Sure, but the communities behind all the FP languages seem to share this same weakness. For obvious reasons, they attract people much more interested in hacking on funky compiler techniques than on mundane things like I/O libraries and documentation.
In contrast, I think Python and Ruby both owe a lot of their success to the people willing to put a lot of energy and polish into this essential but less glamorous work.
The Scala community is more of a blend on this front. It has FP aficionados, but it's also in production use and has commercial contributors focusing on practical issues. If Scala continues to gain popularity, it will probably continue to get more of a practical focus (there are only so many FP geeks in the world).
The other thing with Scala is that it compiles to bytecode; once compiled, it's just Java. And you can always use any Java library. So there's that base of a very solid JVM runtime and very solid ecosystem of libraries that's always there.

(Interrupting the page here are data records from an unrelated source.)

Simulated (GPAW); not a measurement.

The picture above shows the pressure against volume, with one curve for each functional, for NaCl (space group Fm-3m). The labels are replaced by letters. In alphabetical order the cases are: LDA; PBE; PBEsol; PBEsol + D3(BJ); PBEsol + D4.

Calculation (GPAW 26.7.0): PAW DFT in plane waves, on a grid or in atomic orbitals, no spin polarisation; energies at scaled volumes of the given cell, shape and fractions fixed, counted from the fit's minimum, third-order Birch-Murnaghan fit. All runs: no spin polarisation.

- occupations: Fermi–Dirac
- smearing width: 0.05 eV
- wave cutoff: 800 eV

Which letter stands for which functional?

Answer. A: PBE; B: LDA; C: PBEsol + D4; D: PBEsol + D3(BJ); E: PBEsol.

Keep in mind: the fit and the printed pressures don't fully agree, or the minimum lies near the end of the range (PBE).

I don't know, this has not been my experience with Haskell at all. Not only do plenty of people work on all sorts of libraries (there are some really great web frameworks, for example), but they also work on all sorts of "less interesting" stuff. For example, there are some people working to improve Hackage, which is the site that contains Haskell's libraries and their documentation, and Haskell has really good support in Emacs (which is much better than good IDE support!).
I haven't spent much time with Haskell lately but the last time I did Cabal was still way less polished and useful than Ruby's gem system or even Python's pip/distutils stuff. Robust, easy to use package management is step one in getting any new language off the ground, IMO.
Around 2002-2003 I did put a lot of effort into improving the Common Lisp and OCaml ecosystems. My lesson learned was that there's only so much I can do as an individual and that the right kind of pragmatic culture has to exist beforehand.
In contrast, I think Python and Ruby both owe a lot of their success to the people willing to put a lot of energy and polish into this essential but less glamorous work.